Study reveals the final deadline for action on climate change
A new study published by the European Geosciences Union is warning that if governments do not take decisive action to mitigate climate change by 2035, we are likely to reach a point where it will be impossible to limit global warming to 2°C by the end of this century.
The research team, including scientists from the UK and the Netherlands, also found that the opportunity to limit warming to 1.5°C has already ended – unless radical action is taken.
Study co-author Henk Dijkstra is a professor of Dynamical Oceanography at Utrecht University in the Netherlands.
“In our study we show that there are strict deadlines for taking climate action,” said Professor Dijkstra. “We conclude that very little time is left before the Paris targets (to limit global warming to 1.5°C or 2°C) become infeasible even given drastic emission reduction strategies.”
The researchers set out to find the “point of no return,” or the deadline for climate action, which they consider to be the latest possible year the world could begin significantly cutting greenhouse-gas emissions before dangerous climate change becomes inevitable.
Matthias Aengenheyster is a doctoral researcher at the University of Oxford and the study’s lead author.
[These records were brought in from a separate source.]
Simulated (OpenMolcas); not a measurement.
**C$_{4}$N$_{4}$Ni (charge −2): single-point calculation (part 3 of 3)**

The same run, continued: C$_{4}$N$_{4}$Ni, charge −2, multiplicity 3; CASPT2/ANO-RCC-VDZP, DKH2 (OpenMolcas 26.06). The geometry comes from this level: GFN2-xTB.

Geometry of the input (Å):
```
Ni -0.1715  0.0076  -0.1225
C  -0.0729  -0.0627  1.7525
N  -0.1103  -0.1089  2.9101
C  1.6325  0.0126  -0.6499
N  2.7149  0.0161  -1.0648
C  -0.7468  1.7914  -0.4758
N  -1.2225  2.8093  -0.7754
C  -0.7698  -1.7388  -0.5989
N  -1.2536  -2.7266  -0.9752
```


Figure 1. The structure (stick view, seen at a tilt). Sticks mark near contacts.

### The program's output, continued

“The ‘point of no return’ concept has the advantage of containing time information, which we consider very useful to inform the debate on the urgency of taking climate action,” said Aengenheyster.
Based on data from climate models, the team determined that the deadline for starting climate action depends on how fast emissions are reduced by the use of more renewable energy.
If renewable energy could be increased by two percent every year, this must begin by the year 2035. If emissions were reduced at a faster rate by increasing the share of renewable energy by five percent each year, the deadline could be pushed forward ten years to 2045.
The researchers emphasize, however, that even the more modest climate-action scenario is quite ambitious.
“The share of renewable energy refers to the share of all energy consumed. This has risen over the course of over two decades from almost nothing in the late nineties to 3.6% in 2017 according to the BP Statistical Review, so the (yearly) increases in the share of renewables have been very small,” explained study co-author Rick van der Ploeg.
“Considering the slow speed of large-scale political and economic transformations, decisive action is still warranted as the modest-action scenario is a large change compared to current emission rates.”
Professor Dijkstra concluded, “We hope that ‘having a deadline’ may stimulate the sense of urgency to act for politicians and policy makers. Very little time is left to achieve the Paris targets.”
The study is published in the journal Earth System Dynamics.